China and Hungary signed 11 agreements to promote cooperation in fields such as e-commerce, tourism, education and smart cities as Premier Li Keqiang made his first visit to the European country as premier on Nov 28.
The signing was witnessed by Premier Li and Hungarian Prime Minister Viktor Orban following the premier’s participation in the sixth Meeting of Heads of Government of China-Central and Eastern European Countries in Budapest, Hungary’s capital.
On Nov 28, the Premier’s state visit started with a 30-minute welcoming ceremony, during which a cavalry unit passed before the two leaders on a square in front of the Hungarian National Assembly building.
The two leaders have maintained frequent exchanges, as Orban was received by Premier Li in Beijing in May during his visit to China and participation in the Belt and Road Forum for International Cooperation. Hungary also is one of the three countries with a comprehensive strategic partnership with China, following Serbia and Poland.
“Hungary is one of the most beautiful countries I’ve ever visited and has achieved 4 percent economic growth, which is an extraordinary accomplishment for a country with about $20,000 of GDP per capita,” Premier Li said when meeting the media with Orban.
Premier Li said China has a huge market and is a new generator of economic growth, and the two countries should view each other’s development as an opportunity.

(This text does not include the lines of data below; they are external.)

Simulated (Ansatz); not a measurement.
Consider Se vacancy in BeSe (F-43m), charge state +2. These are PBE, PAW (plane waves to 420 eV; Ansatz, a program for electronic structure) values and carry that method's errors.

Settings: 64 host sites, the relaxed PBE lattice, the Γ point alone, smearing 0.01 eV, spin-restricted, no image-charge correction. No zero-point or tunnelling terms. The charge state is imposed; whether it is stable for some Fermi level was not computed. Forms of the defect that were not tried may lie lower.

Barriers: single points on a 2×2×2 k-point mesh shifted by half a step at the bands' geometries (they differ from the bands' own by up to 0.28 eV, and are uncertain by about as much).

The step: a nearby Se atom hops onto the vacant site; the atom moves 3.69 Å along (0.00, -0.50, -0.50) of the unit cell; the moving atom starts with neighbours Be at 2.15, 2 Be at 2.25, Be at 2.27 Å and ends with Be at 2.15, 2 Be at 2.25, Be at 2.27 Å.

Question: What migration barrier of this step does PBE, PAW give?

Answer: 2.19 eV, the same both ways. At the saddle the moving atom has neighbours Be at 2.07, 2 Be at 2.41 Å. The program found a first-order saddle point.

Their bilateral trade maintained double-digit growth last year amid a sluggish global economy and China’s imports from Hungary increased by 20 percent, the Premier said. The first three quarters of this year saw China import more from Hungary than it exported to the country.
Hungary attracts about one-third of the Chinese investments in CEE nations and China will continue investing in its partner to create more jobs and bring it advanced technologies and management experience, Li said.
Last year, bilateral trade increased by 10.1 percent year-on-year to $8.89 billion, making Hungary the third-largest trading partner in Central and Eastern Europe for China, according to the Economic and Commercial Counselor’s Office at the Chinese embassy in Budapest.
Hungary was China’s largest source of imports last year among CEE countries. The EU member’s exports to China were up by 20 percent to $3.46 billion in 2016, the office said. China’s exports to Hungary were up by 4.4 percent last year.
“We want balanced trade and hope Chinese consumers will enjoy more diverse products,” the Premier said. “Hungary and China have had long-term connections in history. We are willing to establish higher-education institutions together and encourage each of the peoples to travel to the other country.”
The Hungarian prime minister said China’s 6 percent to 7 percent economic growth means it has enormous production capacity and will import more goods from other countries.
“Chinese enterprises have made investments all over the world, and many countries want to participate in China’s economic growth. Hungary is the largest destination for Chinese investments in Central and Eastern Europe, and we will provide an inviting environment for investors,” Orban said.